Research
Jun 6, 20266 min readJeTech Lab

Offline RL Learning Quality Changelog: Causal Synthetic Action Loop

Root-cause notes for low candidate yield and the updated missing-combo learning-quality loop.

Agent Model
Offline RL
Learning Quality
Price Causal Mixer

Summary

As of the 2026-06-06 check, the missing-combo offline RL loop was not blocked by runtime failures or upload failures. The bottleneck was learning quality. The latest 40 attempts produced 0 candidate uploads, and the best real gate Sharpe was 0.441 against the 0.700 gate.

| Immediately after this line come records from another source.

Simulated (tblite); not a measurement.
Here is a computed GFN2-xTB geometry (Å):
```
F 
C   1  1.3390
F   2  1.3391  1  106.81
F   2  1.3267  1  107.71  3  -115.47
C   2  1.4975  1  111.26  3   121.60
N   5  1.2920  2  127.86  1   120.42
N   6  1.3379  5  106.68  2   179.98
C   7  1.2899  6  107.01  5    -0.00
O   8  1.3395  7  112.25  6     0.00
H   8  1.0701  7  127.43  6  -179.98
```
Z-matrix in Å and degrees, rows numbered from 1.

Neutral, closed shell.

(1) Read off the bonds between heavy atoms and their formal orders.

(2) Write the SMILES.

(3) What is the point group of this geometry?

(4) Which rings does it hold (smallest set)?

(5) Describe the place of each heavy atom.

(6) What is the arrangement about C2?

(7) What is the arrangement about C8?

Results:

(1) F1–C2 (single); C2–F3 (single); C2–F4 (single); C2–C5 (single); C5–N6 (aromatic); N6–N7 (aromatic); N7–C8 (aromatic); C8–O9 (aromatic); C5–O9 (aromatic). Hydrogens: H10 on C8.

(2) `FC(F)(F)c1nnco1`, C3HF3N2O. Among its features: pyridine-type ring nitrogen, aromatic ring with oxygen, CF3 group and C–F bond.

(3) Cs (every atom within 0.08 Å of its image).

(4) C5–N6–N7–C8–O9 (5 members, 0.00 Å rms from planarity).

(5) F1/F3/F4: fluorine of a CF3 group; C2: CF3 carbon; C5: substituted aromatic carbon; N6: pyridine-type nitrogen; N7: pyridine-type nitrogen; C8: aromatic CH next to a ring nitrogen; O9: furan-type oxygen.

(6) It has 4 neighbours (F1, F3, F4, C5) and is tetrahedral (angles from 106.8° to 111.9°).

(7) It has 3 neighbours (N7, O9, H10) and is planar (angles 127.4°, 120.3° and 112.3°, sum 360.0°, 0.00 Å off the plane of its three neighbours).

The automation now records learning-quality findings after each attempt instead of only checking whether the process is alive. The report separates no-candidate windows, synthetic-real transfer gaps, flat policy collapse, and high-turnover low-Sharpe behavior so the next engineering action is explicit.

Evidence

ItemValue
Analysis windowLatest 40 completed attempts
Candidate uploads0
Candidate S3 model/meta pairs0
Gate failed40
Flat policy collapse12
Synthetic-real Sharpe gaps21
Best recent attemptDOGEUSDT rebrac/tcn/v2
Best rolling 30d Sharpe0.441
Gate threshold0.700

Changes

1. Added the training_progress.py quality-report command. 2. Updated train_missing_agent_combos.sh to refresh learning_quality_changelog.md and learning_quality_summary.json after each recorded attempt. 3. Changed the default missing-combo synthetic action labelers to trend_following,mean_reversion,random. 4. Kept oracle_random_mix out of the default grid; it now requires explicit opt-in for dedicated experiments. 5. Stopped passing --offline-oracle-random-ratio unless oracle_random_mix is actually selected.

Operating Rule

The automation must not stop at "the process is alive" or "there is no error." If no candidates are produced or real gate Sharpe stays weak, it must read the current learning_quality_changelog.md, classify the learning failure, and apply a narrow code or config improvement.

When synthetic Sharpe is high but real gate Sharpe is low, a restart is not the fix. Treat the synthetic action labeler, reward objective, turnover/action regularization, and best-checkpoint selection as the next improvement surface.

Current Run State

The Vast jetech_integrated_offline_v2 session was restarted with causal labelers.

ItemValue
Active comboQQQUSDT / cql / price_causal_mixer / v2
Synthetic action labelerstrend_following,mean_reversion,random
Oracle labelerExcluded by default
Progress Slackdisabled
Attempt/failure/error Slackdisabled
Candidate backtest Slackenabled
Quality changelogenabled

Next Checks

  • Check whether the causal labeler switch reduces flat ratio for cql/price_causal_mixer/v2.
  • If the synthetic-real gap remains, prioritize real-gate-aligned objective tuning or conservative penalty tuning over labeler churn.
  • If best recent Sharpe does not move toward 0.700, narrow the grid around near-miss combos and tune there.